In his latest book, Qadeem Hindustan ki taareekh ke chand goshay (Indology), Rashid Malik has tried to jolt many a writer and musicologist out of their deep slumber. A historian and creative writer with a penchant for musicology, he has challenged a number of obsolete concepts about the origin of the Aryans as well as the so-called filial relationship between ragas and raginis. One of his books on the quantum of Amir Khusrau’s contributions to the refinement of our classical music, though appreciated by some discerning readers, also drew a flak from the generally uneducated and biased musicologists.

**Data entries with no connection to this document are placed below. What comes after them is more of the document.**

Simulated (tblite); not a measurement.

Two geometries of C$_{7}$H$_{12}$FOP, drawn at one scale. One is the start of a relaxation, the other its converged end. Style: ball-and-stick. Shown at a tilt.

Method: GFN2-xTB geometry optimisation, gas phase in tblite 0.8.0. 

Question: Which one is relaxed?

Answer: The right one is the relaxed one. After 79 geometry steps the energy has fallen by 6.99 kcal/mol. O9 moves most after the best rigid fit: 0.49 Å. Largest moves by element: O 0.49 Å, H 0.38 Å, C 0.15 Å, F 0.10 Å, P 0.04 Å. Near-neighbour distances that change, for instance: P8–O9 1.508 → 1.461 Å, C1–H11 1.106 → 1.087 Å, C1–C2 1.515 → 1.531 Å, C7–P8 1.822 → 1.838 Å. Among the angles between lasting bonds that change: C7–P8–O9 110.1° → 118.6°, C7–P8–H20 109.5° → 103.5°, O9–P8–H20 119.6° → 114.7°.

According to Malik ‘Indology’, a new discipline, deals with the pre-history of the subcontinent. It is a prescribed study for the students of history in colleges and universities in various foreign countries but has yet to create a place in the syllabi of history in Pakistani educational institutions. The term has been coined in consonance with terms such as ‘Egyptology’, ‘Assyrialogy’, ‘Tibetology’, ‘Sinology’ and ‘Sindhology’.
Malik throws some light on the treatises of various scholars who in their discourses have laid much emphasis on studying the different languages, cultures and histories of different people in the world. The book under review is a revised and expanded version of a series of articles already published in Pakistan’s prestigious literary magazine Fanoon.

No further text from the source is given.